Glenn Beck has built a strong conservative media competitor with TheBlaze. However, he believes the company doesn’t feature everyone in lockstep with his opinions, and he prefers it that way.

During The Glenn Beck Program Monday, Beck was discussing the Super Bowl, and the reaction to a commercial from the #HeGetsUs group advocating for people to return to church and follow the teachings of Jesus Christ.

That’s when the longtime nationally syndicated host argued that one of the benefits of his media company is the idea that not everyone needs to agree with each other, pointing to the reaction from one of his digital hosts as proof.

“Some people have a problem — in fact, let me read Steve Deace, who I really like, I just happened to disagree with him. But that is the glory of TheBlaze,” said Beck. “We don’t all have to agree, and we don’t force each other to agree. ‘You will say this!’ No. We’re against the whole fascistic brainwashing kind of thing.”

Beck then read Deace’s post on X about the #HeGetsUs ad, which argued the commercial was a misrepresentation of Jesus.

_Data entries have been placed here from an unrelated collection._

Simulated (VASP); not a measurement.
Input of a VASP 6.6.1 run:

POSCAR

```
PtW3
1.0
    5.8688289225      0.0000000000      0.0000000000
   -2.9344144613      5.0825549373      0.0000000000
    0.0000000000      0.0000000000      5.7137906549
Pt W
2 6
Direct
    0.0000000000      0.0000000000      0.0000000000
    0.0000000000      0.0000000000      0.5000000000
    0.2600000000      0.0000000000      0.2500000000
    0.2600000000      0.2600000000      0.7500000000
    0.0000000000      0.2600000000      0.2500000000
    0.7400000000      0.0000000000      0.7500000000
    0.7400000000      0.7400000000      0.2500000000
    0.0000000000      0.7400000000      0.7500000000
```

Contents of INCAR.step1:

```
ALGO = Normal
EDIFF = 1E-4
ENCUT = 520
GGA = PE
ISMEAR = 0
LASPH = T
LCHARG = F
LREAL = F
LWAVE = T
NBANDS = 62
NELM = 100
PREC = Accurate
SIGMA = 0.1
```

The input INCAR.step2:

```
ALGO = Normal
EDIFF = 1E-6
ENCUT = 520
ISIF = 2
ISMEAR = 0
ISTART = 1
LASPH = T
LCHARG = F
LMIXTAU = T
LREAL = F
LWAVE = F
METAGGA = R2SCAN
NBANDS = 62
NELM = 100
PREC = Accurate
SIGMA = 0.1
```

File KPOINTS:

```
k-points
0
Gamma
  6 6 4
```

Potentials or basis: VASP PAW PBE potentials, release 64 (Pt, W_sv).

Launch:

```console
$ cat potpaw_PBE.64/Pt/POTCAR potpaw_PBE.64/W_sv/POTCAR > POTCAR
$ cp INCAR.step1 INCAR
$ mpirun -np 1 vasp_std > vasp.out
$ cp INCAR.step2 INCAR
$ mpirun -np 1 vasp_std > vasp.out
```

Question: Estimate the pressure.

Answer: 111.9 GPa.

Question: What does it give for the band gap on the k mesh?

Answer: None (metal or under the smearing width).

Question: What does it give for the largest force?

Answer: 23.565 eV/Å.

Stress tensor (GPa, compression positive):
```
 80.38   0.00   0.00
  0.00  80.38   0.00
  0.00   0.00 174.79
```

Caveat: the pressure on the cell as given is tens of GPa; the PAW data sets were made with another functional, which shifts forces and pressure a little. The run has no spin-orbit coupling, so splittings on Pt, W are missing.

“I disagree. I’m not mad at this ad at all,” Beck said. “I think it was — it could have been done better by really pointing out our real differences.”

Beck’s comments on disagreements inside his company are similar to those made by The Daily Wire CEO Jeremy Boreing last year after a public spat between co-founder Ben Shapiro and host Candace Owens for her comments about the Israel/Hamas conflict. At the time, Boreing said the company had “a desire not to regulate the speech of our hosts, even when we disagree with them.”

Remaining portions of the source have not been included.